10+ Essential Hadoop Infrastructure Components


The Apache Ambari project is aimed at making Hadoop management simpler by developing software for provisioning, managing, and monitoring Apache Hadoop clusters. Ambari provides an intuitive, easy-to-use Hadoop management web UI backed by its RESTful APIs.
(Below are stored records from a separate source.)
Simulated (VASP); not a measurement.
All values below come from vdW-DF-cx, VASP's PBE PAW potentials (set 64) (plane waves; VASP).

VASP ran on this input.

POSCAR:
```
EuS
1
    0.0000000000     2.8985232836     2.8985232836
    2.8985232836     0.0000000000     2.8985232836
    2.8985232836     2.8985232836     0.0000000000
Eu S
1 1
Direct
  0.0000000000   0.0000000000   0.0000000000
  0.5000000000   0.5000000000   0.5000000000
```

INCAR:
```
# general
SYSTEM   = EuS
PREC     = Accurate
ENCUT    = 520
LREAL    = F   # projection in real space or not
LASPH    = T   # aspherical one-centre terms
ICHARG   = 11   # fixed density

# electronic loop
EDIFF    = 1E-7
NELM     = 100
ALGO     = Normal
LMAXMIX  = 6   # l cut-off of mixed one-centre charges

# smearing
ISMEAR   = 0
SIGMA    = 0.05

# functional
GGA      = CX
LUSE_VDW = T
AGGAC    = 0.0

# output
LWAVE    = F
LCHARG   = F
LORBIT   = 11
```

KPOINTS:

Ambari enables System Administrators to:

  • Provision a Hadoop Cluster
  • Ambari provides a step-by-step wizard for installing Hadoop services across any number of hosts.
  • Ambari handles configuration of Hadoop services for the cluster.

Manage a Hadoop Cluster

  • Ambari provides central management for starting, stopping, and reconfiguring Hadoop services across the entire cluster.

Monitor a Hadoop Cluster

  • Ambari provides a dashboard for monitoring health and status of the Hadoop cluster.
  • Ambari leverages Ambari Metrics System for metrics collection.
  • Ambari leverages Ambari Alert Framework for system alerting and will notify you when your attention is needed (e.g., a node goes down, remaining disk space is low, etc).

Ambari enables Application Developers and System Integrators to easily integrate Hadoop provisioning, management, and monitoring capabilities to their own applications with the Ambari REST APIs.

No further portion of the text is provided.